White House targets trade secret theft with new strategy
WASHINGTON (Reuters) - The White House will tackle the theft of U.S. trade secrets on Wednesday with a new strategy to protect American companies from losing hundreds of billions of dollars in an area of growing concern in relations with China.
"For an economy like ours, that's going to win based on our innovation of what we produce and create, this is a critically important issue," U.S. Trade Representative Ron Kirk said in an interview ahead of the event.
The Obama administration will release its plan one day after a U.S. computer security company said it believed a secretive Chinese military unit was behind a series of hacking attacks.
China flatly denied the accusations made by the company, Mandiant, calling them "unprofessional." Its Defense Ministry said hacking attacks are a global problem and that China is one of the biggest victims of cyber assaults.
An administration official said the new strategy "coordinates and improves U.S. government efforts to protect the innovation that drives the American economy and supports jobs in the United States."
"This strategy is not focused on any one country, nor is it focused on cybersecurity exclusively, though cyber does play an important role," the official said.
Kirk said the problem of trade secret theft in China was a factor in at least some U.S. companies deciding to move operations back to the United States.
The companies have "had very frank conversations with the Chinese, (saying) 'you know it's one thing to accept a certain level of copyright knock-offs, but if you're going to take our core technology, then we're better off being in our home country," Kirk said.
Corporate executives from GE (GE.N) and American Superconductor (AMSC.O), both of which do business in China, will be at the White House on Wednesday to discuss the administration's strategy, along with U.S. Attorney General Eric Holder, Acting Commerce Secretary Rebecca Blank and White House Intellectual Property Enforcement coordinator Victoria Espinel.
Last week, U.S. Representative Dutch Ruppersberger, the top Democrat on the House of Representatives Intelligence Committee, said American companies suffered estimated losses in 2012 of more than $300 billion due to trade secret theft, much of it due to Chinese cyber espionage.
House Intelligence Committee Chairman Mike Rogers, at the same event, said the degree of theft was unprecedented.
"Nation-states like China are stealing intellectual property at a breathtaking pace, taking it back, repurposing and then using it to compete against those very same companies around the world, at a huge disadvantage to the company they just stole it from," Rogers said.
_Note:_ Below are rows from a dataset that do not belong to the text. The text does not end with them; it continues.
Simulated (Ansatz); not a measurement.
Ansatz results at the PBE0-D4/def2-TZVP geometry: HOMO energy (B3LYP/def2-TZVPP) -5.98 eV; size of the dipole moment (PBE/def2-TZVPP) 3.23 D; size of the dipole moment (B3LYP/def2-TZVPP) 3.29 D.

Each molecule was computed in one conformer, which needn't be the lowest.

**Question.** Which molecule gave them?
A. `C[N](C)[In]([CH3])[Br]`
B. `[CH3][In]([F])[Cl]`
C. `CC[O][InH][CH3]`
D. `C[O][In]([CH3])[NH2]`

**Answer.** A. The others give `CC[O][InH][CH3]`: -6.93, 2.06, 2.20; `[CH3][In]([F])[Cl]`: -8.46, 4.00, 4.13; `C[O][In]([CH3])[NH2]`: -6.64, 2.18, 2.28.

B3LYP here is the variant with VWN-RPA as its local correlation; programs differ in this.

The U.S. Trade Representative's office, in its annual report in December on China's compliance with World Trade Organization rules, said that trade secret theft was a growing problem in the commercial relationship, and that many U.S. companies feared talking openly about it because of the damage that disclosure could cause.
"The United States is concerned about a growing number of cases in which important trade secrets of U.S. companies have been stolen by, or for the benefit of, Chinese competitors," USTR said in that report.
It said American companies have had trouble getting redress through the Chinese legal system in such cases, "despite compelling evidence demonstrating guilt."
"The United States is also concerned that many more trade secrets cases involving U.S. companies and Chinese competitors go unreported, because U.S. companies want to avoid the costs of pursuing legal relief, when weighed against the likelihood of obtaining no redress through Chinese legal channels and the possible commercial repercussions for them if they shine light on the conduct at issue," the report said.